Refresher Camp for Yaki Ambassadors

One of the activities of Selamatkan Yaki (SY) conservation programme is the Yaki Youth Camp (YYC), a capacity building activity to train and develop select local youths to become Yaki Ambassadors in North Sulawesi. Through SY’s Education & Awareness Raising Strategy (EARS) unit, we conduct this conservation training camp to facilitate the ambassadors with a deeper understanding about yaki and the various threats that they face, to expand their knowledge in conservation as well as develop their skills, leadership and confidence to better equip them in educating and raising public awareness. YYC was first conducted in 2014 at the Yayasan Institut Seni Budaya Sulawesi Utara in Tompaso, Minahasa with participants from our first campaign areas Tomohon-Langowan, followed by YYC 2015 with participants from our second campaign areas Bitung-Airmadidi, then YYC 2016 with participants from our third campaign area South Minahasa. Following these camps, the youth Yaki Ambassadors have helped us reach over 30.000 local students, teachers and other members of communities throughout all three campaign areas, through school talks, information stands and giving independent talks in their neighborhoods, extracurricular clubs and church gatherings, embodying their environmental identities by acting as an ambassador for M. nigra conservation in their own community.

On June 25-28, 2018, we held the Yaki Youth Camp: Refresher Training 2018 at TWA Batuputih Camping Ground in Tangkoko for the most active and dedicated youth Yaki Ambassadors from all three campaign areas. This 4 day/3 night refresher training camp gave us the chance to re-engage with a total of 23 ambassadors, to continue to motivate and inspire them, revive their confidence as well as encourage creative thinking to develop youth-empowered conservation initiatives. The purpose of this refresher camp is to further mold these youth Yaki Ambassadors to become more confident in educating their peers and raising public awareness about yaki conservation, to help them further understand how to become a “role model” for environment-friendly behaviour, to brainstorm together about various conservation actions that are both creative and effective as well as to encourage them to continue actively support SY activities, considering the intensity of illegal hunting that still threatens yaki population and other protected wildlife in North Sulawesi.
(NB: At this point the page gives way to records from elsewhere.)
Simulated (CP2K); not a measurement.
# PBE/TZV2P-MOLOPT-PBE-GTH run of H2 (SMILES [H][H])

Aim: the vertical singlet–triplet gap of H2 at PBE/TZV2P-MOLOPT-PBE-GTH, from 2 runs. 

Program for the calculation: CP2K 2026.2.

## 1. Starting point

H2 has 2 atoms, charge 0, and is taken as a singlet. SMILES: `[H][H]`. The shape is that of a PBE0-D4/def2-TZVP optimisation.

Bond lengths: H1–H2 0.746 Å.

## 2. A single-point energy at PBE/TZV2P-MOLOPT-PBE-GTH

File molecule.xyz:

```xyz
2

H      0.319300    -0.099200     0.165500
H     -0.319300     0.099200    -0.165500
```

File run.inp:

During this action-packed camp, participants were provided with various activities, games as well as inspirational and educational talks by speakers whom are experts in the field, such as Dr. John Tasirin from Sam Ratulangi University who talked about biodiversity in North Sulawesi and Dwiyandhi Febriyanti from Macaca Nigra Project (MNP) who took the participants to see yaki in their natural habitat while providing in-depth explanation about the species and the conservation efforts that MNP is doing. Billy Lolowang from Tasikoki Wildlife Rescue & Education Center helped the participants understand more about wildlife rescue and explained about Tasikoki’s role in it and Grace Nelwan, a long-time mentor for North Sulawesi’s network of tourism pageants, got on board to provide the Yaki Ambassadors with public speaking training and helped them find solutions for the various obstacles that they may encounter in the field. We also had the absolute pleasure of having Indonesian Yaki Ambassador Khouni Lomban Rawung share her experiences as Yaki Ambassador whom has gone above and beyond to support conservation efforts in North Sulawesi, further motivating her fellow ambassadors while also discussing conservation issues and how we can work together to mitigate them.

Camp participants proved to be highly enthusiastic and involved all throughout camp, as can be seen through how they really got into the discussion and brainstorm sessions which would often become exciting. They also provided personal reflection and evaluation of their experiences, providing indicators of the impact of their involvement as representatives of conservation efforts on both their personal development and their involvement with local communities. They shared aspirations and hopes for the future of wildlife conservation and reached a consensus to keep supporting the conservation of protected wildlife, especially yaki.

Following this refresher camp, we are confident to see more real conservation actions by the Yaki Ambassadors to help mitigate conservation issues in North Sulawesi, through community engagement and raising public awareness as well as promoting positive behaviour towards the environment. Together we will save the yaki!